There are certain people who emanate light. Shining their soul from within their body and out into the world. Alec Vishal Rouben is one of those people. A yoga teacher and a university student at CU Boulder, I met Alec as an 18-year-old, newly back from my first semester of college.


On the first night I met Alec, I sat with him and his roommates on a big, slightly worn-out couch in their living room. It was a typical scene – a room of young people enjoying their evenings in a room covered with tie-dye tapestries and warm, hazy light.


Alec and I created a connection through our love of Colorado, a few close friends, and ultimately through the joint-belief that the practice of yoga will lead you down a transformational path.

One afternoon, I sat down with Alec after attending a delightful yoga class he led at PrAna’s small studio next door to Ku Cha House of Tea, where we settled down onto ground cushions to discuss life and LOVEtriBE.


I’ve often noticed that those who have gone down a more spiritual or non-traditional path in life often have a pivotal moment when that all changed. And Alec’s story is no different. For him, the moment happened beneath a willow tree.


“Do you see this tattoo on my ankle?” Alec asks me, as he pulls up his pant leg to reveal a beautiful gray and black inked image of a willow tree resting atop his right leg.

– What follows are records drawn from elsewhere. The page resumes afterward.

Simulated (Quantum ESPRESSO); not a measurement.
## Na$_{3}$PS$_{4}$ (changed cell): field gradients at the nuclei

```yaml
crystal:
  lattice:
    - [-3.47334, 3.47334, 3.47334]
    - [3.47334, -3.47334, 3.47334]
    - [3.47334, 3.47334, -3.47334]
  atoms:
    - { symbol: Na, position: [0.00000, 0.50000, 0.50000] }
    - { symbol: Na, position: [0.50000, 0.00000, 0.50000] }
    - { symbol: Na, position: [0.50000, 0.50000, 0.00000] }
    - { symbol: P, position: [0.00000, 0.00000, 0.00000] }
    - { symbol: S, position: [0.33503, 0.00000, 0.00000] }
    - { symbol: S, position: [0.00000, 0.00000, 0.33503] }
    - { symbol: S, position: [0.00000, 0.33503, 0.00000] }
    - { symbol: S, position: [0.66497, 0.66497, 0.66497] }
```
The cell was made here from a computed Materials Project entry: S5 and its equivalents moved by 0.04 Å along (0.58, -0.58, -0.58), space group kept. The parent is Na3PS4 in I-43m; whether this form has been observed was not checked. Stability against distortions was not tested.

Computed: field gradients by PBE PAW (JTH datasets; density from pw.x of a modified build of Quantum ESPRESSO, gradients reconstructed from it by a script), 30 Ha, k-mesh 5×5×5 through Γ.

“It was my senior year in Kentucky.” Alec explains. “I was going through some hard times and I was experimenting with a lot at that point in my life. One day, I was sitting under this willow tree and I was meditating. This huge, beautiful willow tree and in came an epic rainstorm. Trees were falling, it was incredible. As I sat there, I went outside of my body. I went out into the Milky Way. Way, way out. I saw all these humans living their lives. And, I saw myself. I saw myself worrying about all of the insignificant things that I did. I saw all this pity. I realized that all of my worries were coming from small things. It was about stupid stuff.”


Alec gingerly sipped his tea as he continued, “In that moment, I realized: why am I worrying about this? Look at my life, look how blessed I am. And then I woke up. I had been asleep under the willow tree during the storm, and I opened my eyes and I had this huge epiphany; this huge realization of how blessed I am and how much gratitude I really should be having in my life.”




A small smile touches Alec’s face, and then vanishes. “I went inside and I instantly had a seizure. I fell on the ground in front of all my friends and my dad, I’ll never forget it. I thought I was dead; it was as simple as that. I thought I had transitioned and I was done. Game over, boom. It took me five minutes to realize I was alive, and when I realized I was living, I wrote this paper, which I still have, and the last two words that manifested were: love life. I’ve carried that with me ever since.”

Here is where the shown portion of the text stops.